JuliaDatabases / ODBC.jl

An ODBC interface for the Julia programming language
https://odbc.juliadatabases.org/stable
Other
106 stars 63 forks source link

BoundsError when loading >256 character varchar fields from Amazon Athena #240

Closed MegaByte closed 4 years ago

MegaByte commented 5 years ago

Similar to #226, but not fixed for the Amazon Athena connections. Attempting to select from varchar fields results in the following error if the returned data is larger than 256 characters:

BoundsError: attempt to access 256-element Array{UInt8,1} at index [1:259]

Stacktrace:
 [1] throw_boundserror(::Array{UInt8,1}, ::Tuple{UnitRange{Int64}}) at ./abstractarray.jl:484
 [2] checkbounds at ./abstractarray.jl:449 [inlined]
 [3] getindex(::Array{UInt8,1}, ::UnitRange{Int64}) at ./array.jl:735
 [4] cast!(::Type{Union{Missing, String}}, ::ODBC.Query{missing,NamedTuple{(:metadata,),Tuple{Union{Missing, String}}},Tuple{Array{Union{Missing, String},1}}}, ::Int64) at /Users/aaron/.julia/packages/ODBC/P6nfr/src/Query.jl:256
 [5] (::getfield(ODBC, Symbol("##10#12")))(::Int64) at /Users/aaron/.julia/packages/ODBC/P6nfr/src/Query.jl:122
 [6] foreach(::getfield(ODBC, Symbol("##10#12")), ::UnitRange{Int64}) at ./abstractarray.jl:1866
 [7] ODBC.Query(::ODBC.DSN, ::String) at /Users/aaron/.julia/packages/ODBC/P6nfr/src/Query.jl:122
 [8] #query#15(::Bool, ::Bool, ::Dict{Int64,Function}, ::Function, ::ODBC.DSN, ::String, ::Type{DataFrame}) at /Users/aaron/.julia/packages/ODBC/P6nfr/src/Query.jl:390
 [9] query at /Users/aaron/.julia/packages/ODBC/P6nfr/src/Query.jl:385 [inlined]
 [10] query(::ODBC.DSN, ::String) at /Users/aaron/.julia/packages/ODBC/P6nfr/src/Query.jl:376
 [11] top-level scope at In[52]:1
quinnj commented 4 years ago

It would be worth seeing if this is an issue on master after the big rewrite.

I could see this issue happening if the "column size" was returned as 256, but when we actually fetched the column, it had a length > 256 (in the example you posted, 259). That would be an annoying/bad move by the athena odbc driver, but we could perhaps find a work-around (like checking that we indeed have enough room before decoding, or re-allocating or something).

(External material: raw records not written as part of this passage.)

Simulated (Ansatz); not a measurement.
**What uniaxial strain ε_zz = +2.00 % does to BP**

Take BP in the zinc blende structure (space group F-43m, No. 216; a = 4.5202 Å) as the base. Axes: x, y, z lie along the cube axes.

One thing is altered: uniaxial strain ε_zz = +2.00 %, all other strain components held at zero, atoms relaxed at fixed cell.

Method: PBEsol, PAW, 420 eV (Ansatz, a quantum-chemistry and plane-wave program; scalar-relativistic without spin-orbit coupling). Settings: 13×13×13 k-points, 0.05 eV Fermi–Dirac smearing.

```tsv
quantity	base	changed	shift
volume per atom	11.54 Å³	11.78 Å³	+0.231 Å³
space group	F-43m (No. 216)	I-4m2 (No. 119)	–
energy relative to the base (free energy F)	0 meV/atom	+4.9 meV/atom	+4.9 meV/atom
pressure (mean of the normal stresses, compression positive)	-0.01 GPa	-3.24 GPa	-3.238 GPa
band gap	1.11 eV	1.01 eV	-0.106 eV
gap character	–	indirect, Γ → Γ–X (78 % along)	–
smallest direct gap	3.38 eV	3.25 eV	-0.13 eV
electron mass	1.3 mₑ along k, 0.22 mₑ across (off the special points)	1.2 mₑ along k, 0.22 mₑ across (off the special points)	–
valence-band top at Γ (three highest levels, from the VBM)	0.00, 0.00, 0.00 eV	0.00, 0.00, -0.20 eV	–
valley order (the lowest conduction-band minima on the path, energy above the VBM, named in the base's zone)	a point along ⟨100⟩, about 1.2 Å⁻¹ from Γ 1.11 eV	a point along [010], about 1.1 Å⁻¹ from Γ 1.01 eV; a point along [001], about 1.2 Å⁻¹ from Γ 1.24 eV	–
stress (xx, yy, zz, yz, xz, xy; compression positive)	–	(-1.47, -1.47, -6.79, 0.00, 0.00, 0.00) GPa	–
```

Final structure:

quinnj commented 4 years ago

Screen Shot 2020-05-28 at 9 06 06 PM So one thing I noticed while testing the athena driver locally is that the default setting in the driver is to not allow/fetch more than 256 characters for string columns. This is adjustable in the driver configuration, so I'm going to close this for now unless someone sees another issue.